Almost like a stereotypical action movie villain (I hear echoes of Goldfinger's big evil scheme speech while James Bond overhears) reciting his plan to his henchmen, Demetrius just puts it out there: they need to keep the system the way it is, because they have a vested interest in it.  Their comfortable lifestyles and cushy places in society come from keeping the Artemis-cult in full swing, and so they will do whatever it takes to keep that business booming.  It is a matter, not only of money, but of keeping the status of their city and keeping their influence in that city.  And boy, when money, prestige, and power are on the line, it sure is tempting to sell your soul to hold onto that unholy trinity.  

The thing that just haunts me about this snippet from Acts is that if you're Demetrius and his gang, all of this seems good and noble.  If you're part of the Silversmith Lobby of Ephesus, it seems indeed right and salutary to want to do everything in your power to stop Paul.  From their vantage point, Paul is a direct threat to everything they hold dear: the "greatness" of their city, their heritage, their prestige, their identity, and yes, their fortunes.  Being opposed to idol-worship in Ephesus would be taken as subversive, unpatriotic, and dangerous to the local economy!  Of course any red-blooded Ephesian would be willing to rough up some outsider named Paul and his religious message that was opposed to that whole system--they wanted to keep making money, and they wanted to protect their local economy, and they wanted to keep telling themselves they were "great."  And as long as they had a booming cult of a popular goddess, they could keep all the other wheels of business turning.  It would have to be pretty hard to stand up against all of that and speak up against it.  You'd be viewed as an insidious threat, even if all you ever used were your words.

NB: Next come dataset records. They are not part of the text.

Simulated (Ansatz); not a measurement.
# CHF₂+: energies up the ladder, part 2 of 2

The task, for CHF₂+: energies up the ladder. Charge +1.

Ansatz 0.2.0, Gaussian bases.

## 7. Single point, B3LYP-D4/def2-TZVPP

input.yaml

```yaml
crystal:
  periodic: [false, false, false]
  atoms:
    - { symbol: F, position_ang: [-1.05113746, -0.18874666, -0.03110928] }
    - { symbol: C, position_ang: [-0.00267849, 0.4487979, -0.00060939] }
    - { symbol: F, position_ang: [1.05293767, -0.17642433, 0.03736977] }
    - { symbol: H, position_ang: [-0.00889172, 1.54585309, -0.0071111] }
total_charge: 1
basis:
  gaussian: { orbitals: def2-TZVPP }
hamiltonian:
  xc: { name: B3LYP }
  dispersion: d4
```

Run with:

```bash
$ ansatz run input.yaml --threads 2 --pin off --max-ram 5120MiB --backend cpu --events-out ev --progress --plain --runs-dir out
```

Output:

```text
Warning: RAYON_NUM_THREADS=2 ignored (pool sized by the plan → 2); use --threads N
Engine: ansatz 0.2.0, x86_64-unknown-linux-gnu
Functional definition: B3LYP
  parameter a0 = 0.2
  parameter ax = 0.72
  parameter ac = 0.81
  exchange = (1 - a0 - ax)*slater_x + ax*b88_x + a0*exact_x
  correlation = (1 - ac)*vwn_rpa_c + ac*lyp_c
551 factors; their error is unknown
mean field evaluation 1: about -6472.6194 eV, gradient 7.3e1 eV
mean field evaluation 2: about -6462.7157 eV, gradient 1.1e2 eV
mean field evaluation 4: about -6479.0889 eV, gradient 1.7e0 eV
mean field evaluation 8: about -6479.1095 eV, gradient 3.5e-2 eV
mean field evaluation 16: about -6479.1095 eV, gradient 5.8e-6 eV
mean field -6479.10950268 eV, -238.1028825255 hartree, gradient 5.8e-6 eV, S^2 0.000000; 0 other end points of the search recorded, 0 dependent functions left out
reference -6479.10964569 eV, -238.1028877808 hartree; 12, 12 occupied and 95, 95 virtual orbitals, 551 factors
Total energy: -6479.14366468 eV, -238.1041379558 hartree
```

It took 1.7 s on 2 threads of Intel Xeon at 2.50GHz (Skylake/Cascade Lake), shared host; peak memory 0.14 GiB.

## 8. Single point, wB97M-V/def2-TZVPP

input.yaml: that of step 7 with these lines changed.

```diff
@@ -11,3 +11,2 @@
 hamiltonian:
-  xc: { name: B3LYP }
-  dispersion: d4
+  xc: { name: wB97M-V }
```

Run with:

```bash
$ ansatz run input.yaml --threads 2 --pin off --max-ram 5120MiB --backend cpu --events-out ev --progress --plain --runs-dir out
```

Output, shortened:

So, yeah... we don't have silver-smithing as a major economic power these days.  And by and large the First Church of Artemis doesn't have the sway it once had, maybe.  But without a doubt there are the same pressures, the same competing impulses, and the same wicked logic around us all the time.  So often, we get swept up in preserving "the system"--the way things are, all around us--because we build our jobs, and our families, and our livelihoods, and our pride on those systems.  And when anything--even the Gospel of Jesus Christ--seems to threaten that system, we find ways to stifle it, discredit it, silence it, or to ignore it.  Once we decide we are committed to keeping things "the way they are," we will start getting defensive about anything that rocks that boat or threatens the way the system works--even if the system is terrible for some people.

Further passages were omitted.